In the second sentence in the passage, Chopin focuses internally on what is taking place in relation to Calixta. This passage states, “She was a revelation in that dim, mysterious chamber; as white as the couch she lay upon” (Chopin). Among the important questions related to this story and this passage is the extent that Calixta has engaged in morally dubious behavior by participating in this affair. Critics have considered this question and noted that, “the search for selfhood are presented as part of a positive process, despite what the social and moral commandments say” (Stein 53). This question is significant in relation to this passage because Chopin appears to be using white color symbolism as a means of attesting to Calixta’s virtuous behavior. Focusing on the white symbolism, another critic argued, “The calyx of the mature lily is the same white as the flower petals themselves; Calixta likewise presents a totally white impression, for she is wearing a “white sacque” which she unfastens “at the throat” (Baker 225). Further, this critic states that the, “generous abundance of her passion, without guile or trickery, was like a white flame” (Baker 225). Subsequently, this passage and the white symbolism within it and throughout the text are significant as a means of attesting to Calixta’s feminist empowerment within the context of her womanhood and marriage.
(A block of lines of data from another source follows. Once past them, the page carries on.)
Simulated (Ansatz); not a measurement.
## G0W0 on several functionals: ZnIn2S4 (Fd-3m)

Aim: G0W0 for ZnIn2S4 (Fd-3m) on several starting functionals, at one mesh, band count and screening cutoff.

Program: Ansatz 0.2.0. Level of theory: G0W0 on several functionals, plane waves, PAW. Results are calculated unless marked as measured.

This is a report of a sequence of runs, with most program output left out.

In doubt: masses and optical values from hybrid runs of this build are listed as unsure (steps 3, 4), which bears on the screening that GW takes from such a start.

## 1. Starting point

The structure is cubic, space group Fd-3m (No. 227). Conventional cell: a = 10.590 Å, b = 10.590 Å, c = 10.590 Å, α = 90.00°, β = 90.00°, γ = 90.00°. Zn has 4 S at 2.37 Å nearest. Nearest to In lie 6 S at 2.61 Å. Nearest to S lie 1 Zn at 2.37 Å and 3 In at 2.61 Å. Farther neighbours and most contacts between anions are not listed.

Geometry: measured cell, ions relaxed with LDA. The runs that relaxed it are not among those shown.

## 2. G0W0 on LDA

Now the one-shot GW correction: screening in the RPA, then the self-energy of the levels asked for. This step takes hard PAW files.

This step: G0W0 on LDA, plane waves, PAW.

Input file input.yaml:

In the third part of the passage, Chopin continues to focus directly on Calixta, but interrelates this attention with the aforementioned affair. Chopin writes, “Her firm, elastic flesh that was knowing for the first time its birthright, was like a creamy lily that the sun invites to contribute its breath and perfume to the undying life of the world” (Chopin). In this instance, one recognizes that Chopin in large part continues to advance the narrative surrounding female empowerment and Calixta’s virtuosity in the face of the affair. One recognizes that continued theme in regards to Chopin’s indication that Calixta’s flesh knew for the first time its birthright. Such a statement would seem to reflect the underlining assumption that Calixta was justified in engaging in this type of behavior because it constituted her naturally realizing her true self. Another writer noted that in relation to this story, “Her writing challenged the American newspaper tradition by the bold expression of woman’s longing for sexual and personal freedom, which makes Calixta feel liberated and not as a sinner” (张佳音 248). Similarly, yet another critic recognized that, “With women like Calixta from “The Storm”…Chopin offers alternatives to the stifling married life of the period” (Farca 1). In this respect, Chopin is indicating that just as the flower opens up to the world and blooms, so is Calixta exhibiting her sexuality through such an affair a natural part of her womanhood. Of course, the metaphor of the white lily flower and its blooming represents such a metaphor of natural realization of this selfhood.
In conclusion, this essay has examined a passage from Kate Chopin’s “The Storm.” Within this spectrum of investigation, the research has argued that this passage implements metaphor to articulate the nature of the affair Calixta is participating in, as well as her purity in relation to this affair. From a broader perspective, it’s clear that Chopin is advancing a more comprehensive critique and re-imagination of the nature of feminist identity and liberating Calixta from these shackles. Ultimately, this story is powerful because in Chopin’s aesthetic sensibility and artistry, as well in relation to her revolutionary feminist imagination.
- 张佳音. “Calixta is Not A Sinner—A Feminism Study of Kate Chopin’s ‘The Storm’.” 校园英语 4 (2017): 248-248.
- Baker, Christopher. “Chopin’s the Storm.” The explicator 52.4 (1994): 225-226.
- Bodenmiller, Amy. “A Stormy Justification: New Criticism on Chopin’s” The Storm”.” (2013).
- Farca, Paula Anca. “Foucault informs Kate Chopin’s short fiction.” Academic Exchange Quarterly 11.1 (2007): 120-124.
- Stein, Allen. “The Kaleidoscope of Truth: A New Look at Chopin’s” The Storm”.” American Literary Realism 36.1 (2003): 51-64.